Thomas Jay Ellis, a Republican who was chairman of the commissioners when the building was bought, has repeatedly said it was a good deal for the county.
Prior to the purchase, he has pointed out, the county was leasing much of the building for more than $2 million a year, and rents were rising sharply.
"It bothers me sometime when I read about the re-constructionist history," Ellis said in an August interview. "But it was a good idea to buy at the time."
The other Republican commissioner then, James R. Matthews, said he largely deferred to Ellis' judgment. Matthews was running for lieutenant governor in 2006 and spent much of his time outside the county - which he said made it difficult to monitor the sale process.
"I felt kind of like the guy in the back seat," he said.
The third commissioner at the time, Democrat Ruth Damsker, attended numerous meetings on the sale but said she, too, deferred to the chairman.
"It was Tom Ellis' baby," said Damsker, adding that she had only a vague recollection of the purchase process. "This is something he really wanted to do."
Over the years, the building's woes became well-known. In 2010, Matthews, then chairman of the commissioners, said at one of their meetings that although he was shocked by items such as a $3.8 million repair bill for the underground garage, it was just one of the problems at One Montgomery Plaza.
"It's like it was built to fail," he said at the time.
In the August interview, Ellis said some of the biggest problems that have been uncovered were impossible to detect at the time of the purchase.
"We knew the problems of the building, except for some of the problems under the façade, which you couldn't possibly know when you're buying a building," he said.
"And we had lots of different surveys, brought in different engineers, but nobody would have found anything under the bricks," he said. "I mean, it's impossible. It's just like a house."
The garage defects were detected more than three months before the purchase. The engineering firm Highland Associates conducted a limited inspection and told the county that the building's structure was "in generally good condition," but that the steel-and-concrete parking deck had problems.

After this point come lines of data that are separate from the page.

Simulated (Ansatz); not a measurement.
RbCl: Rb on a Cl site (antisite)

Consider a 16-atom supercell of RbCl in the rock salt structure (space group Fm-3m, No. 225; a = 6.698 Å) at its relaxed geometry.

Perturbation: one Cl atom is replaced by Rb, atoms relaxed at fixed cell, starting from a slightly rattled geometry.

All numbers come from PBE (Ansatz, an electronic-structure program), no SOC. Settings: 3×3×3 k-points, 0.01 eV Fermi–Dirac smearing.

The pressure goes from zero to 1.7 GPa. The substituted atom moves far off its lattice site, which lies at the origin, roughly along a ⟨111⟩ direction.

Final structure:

The firm said water and brine had so weakened some areas of the flooring that some of the concrete and reinforcing steel had disintegrated.
In 2010, when the problems became clear, the county solicitor's office conducted a review and found that officials had mistakenly estimated the cost for garage repairs at less than $200,000. It said there were no records explaining that estimate.
Two months before the purchase, the county announced plans to buy the building and commit $2 million to renovations - including garage repairs. When the county said it was issuing a bond to finance the purchase, it again used the $2 million figure for planned renovations.
But the solicitor's 2010 review noted, "The offering statement for the bond issue did not provide any basis to support the estimated repair cost."
The review, which took place when Republicans still held a 2-1 majority of the commissioners, did not assign blame for the problems or explain why they were not addressed earlier.
In addition to saying the purchase was a good deal for the county, Ellis defended the commissioners' 2006 decision to involve then-deputy county solicitor Carolyn Tornetta Carluccio in the purchase.
He said Carluccio, a former federal prosecutor who is now a Montgomery County Court judge, told him and the other commissioners that she and her family were minority owners in the building.
"There clearly is a conflict, and that's why she brought it to my attention," said Ellis, a lawyer and longtime SEPTA board member who was a county commissioner from 2003 to 2008. "She was the first one to recognize there was a conflict."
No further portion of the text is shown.